I just finished ‘How Much is Enough?’ by RobertSkidelsky. I certainly do not agree with many of the explanations provided in the book and many of the suggestions made. Yet, it is a thought-provoking book, no doubt about that! Skidelsky has shown courage to develop suggestions, based on explanations, with acknowledged religious overtone. He does now thump the chest while arguing that government policy should cease to be the value-neutral or liberal or efficiency based and it should explicitly move away from mad pursuit of growth. Clearly, his explanation lacks sophistication and is more of a persuasive nature, the style which we miss in the days of semi-formal books published by Economists about everything under the sky.  But he takes on an interesting journey to establish that there is more to life, more to policy-making than some digits.

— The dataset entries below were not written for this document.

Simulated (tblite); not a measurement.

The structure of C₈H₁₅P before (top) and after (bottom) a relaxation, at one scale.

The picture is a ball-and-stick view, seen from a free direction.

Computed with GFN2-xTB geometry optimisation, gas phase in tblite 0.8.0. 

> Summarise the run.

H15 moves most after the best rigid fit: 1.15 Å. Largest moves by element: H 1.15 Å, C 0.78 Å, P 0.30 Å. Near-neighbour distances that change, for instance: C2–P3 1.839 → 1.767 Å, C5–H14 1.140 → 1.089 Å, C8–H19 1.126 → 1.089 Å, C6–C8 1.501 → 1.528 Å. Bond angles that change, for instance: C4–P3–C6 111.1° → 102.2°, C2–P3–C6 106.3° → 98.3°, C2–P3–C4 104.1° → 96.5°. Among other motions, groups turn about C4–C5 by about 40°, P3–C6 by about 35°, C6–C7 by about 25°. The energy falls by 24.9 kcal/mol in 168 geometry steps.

I have always though that Religion was a way, at least theoretically, to tap the consumption. Why any ancient civilization would have thought to tap off the consumption? Obvious answer is ‘the resource constraint’. But there is more to consumption control than sustainability. There is good moral argument of why any society, whether resource abundant or scarce, needs to promote values different that consumption maximization.
I understand that there is always some totalitarian agenda lurking in moral and non-liberal sounding arguments. But, we must ask that is being liberal is all about following our senses or being free to discover the basis for all our actions, even an action of denying or accepting liberal point of views.